This also ties in with the races, discussed above. Kender, Tunker Gnomes, and Gully Dwarves were already defined, and you didn't have a lot of options in _how_ to play them.

Dragonlance 1E -> too many limits.
 

log in or register to remove this ad


Re: Re: Re: Why no love for Dragonlance? [slightly rantish]

Zappo said:
Hey, thanks. This sentence right after the quote allowed me to better focus on what I dislike about Dragonlance.

Any heroic setting that has to be tweaked in order to allow the PCs to be the central heroes has issues.

A setting cannot be heroic if it doesn't have heroes, and if it already has/has already had heroes then tweaking will always be necessary to incorporate PC's into that heroic mix, unless the heroes havn't really done anything significant storywise. Dragonlance is in the peculiar position of having both a rich history, as some other settings do, but also a very massive center of gravity. Other stories are possible.. I mean there are how many other Dragonlance books about other events?.. and these do not require tweaking in order to be told. But these are secondary stories featuring secondary heroes.
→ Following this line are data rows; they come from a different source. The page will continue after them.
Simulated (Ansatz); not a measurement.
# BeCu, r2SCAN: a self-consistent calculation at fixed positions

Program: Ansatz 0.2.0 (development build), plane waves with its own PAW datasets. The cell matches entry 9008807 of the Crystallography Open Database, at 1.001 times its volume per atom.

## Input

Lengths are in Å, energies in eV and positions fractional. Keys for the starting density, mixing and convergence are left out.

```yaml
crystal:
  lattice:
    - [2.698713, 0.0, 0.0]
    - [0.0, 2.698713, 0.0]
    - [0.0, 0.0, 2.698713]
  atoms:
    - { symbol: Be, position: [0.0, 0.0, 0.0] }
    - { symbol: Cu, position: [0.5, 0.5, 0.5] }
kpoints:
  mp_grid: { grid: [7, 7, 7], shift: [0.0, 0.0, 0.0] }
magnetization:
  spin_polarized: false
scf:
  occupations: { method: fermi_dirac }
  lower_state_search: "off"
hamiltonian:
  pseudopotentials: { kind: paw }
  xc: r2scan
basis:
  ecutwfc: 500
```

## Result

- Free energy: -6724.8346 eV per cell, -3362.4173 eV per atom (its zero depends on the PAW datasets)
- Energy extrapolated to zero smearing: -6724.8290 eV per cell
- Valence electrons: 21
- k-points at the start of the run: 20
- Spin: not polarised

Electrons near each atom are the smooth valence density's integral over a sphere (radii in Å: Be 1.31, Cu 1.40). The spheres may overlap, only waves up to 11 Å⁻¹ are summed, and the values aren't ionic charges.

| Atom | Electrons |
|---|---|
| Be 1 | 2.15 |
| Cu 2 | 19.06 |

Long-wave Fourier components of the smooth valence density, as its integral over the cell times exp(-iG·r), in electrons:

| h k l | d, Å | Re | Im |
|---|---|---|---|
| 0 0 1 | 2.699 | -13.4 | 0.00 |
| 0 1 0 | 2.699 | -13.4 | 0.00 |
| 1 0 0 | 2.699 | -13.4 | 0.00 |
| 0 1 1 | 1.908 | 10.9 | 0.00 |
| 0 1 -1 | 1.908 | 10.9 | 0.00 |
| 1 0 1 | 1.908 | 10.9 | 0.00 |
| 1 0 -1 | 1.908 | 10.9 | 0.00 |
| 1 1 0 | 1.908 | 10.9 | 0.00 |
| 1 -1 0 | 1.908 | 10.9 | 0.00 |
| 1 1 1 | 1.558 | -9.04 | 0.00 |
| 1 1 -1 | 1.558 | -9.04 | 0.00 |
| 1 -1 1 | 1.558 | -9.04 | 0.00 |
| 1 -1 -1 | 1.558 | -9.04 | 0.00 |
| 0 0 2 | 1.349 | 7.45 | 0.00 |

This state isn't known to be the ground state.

I see no reason to be hostile to the setting simply because you can't outdo the people who have already played there. The world is just different from places like the Realms because things have actually happened there, events on the order of how world wars have affected us, and history has moved forward, and things have changed dramatically. If this, your life, were a game, and you expected to be the next Caesar, you'd be in for a world of disappointment.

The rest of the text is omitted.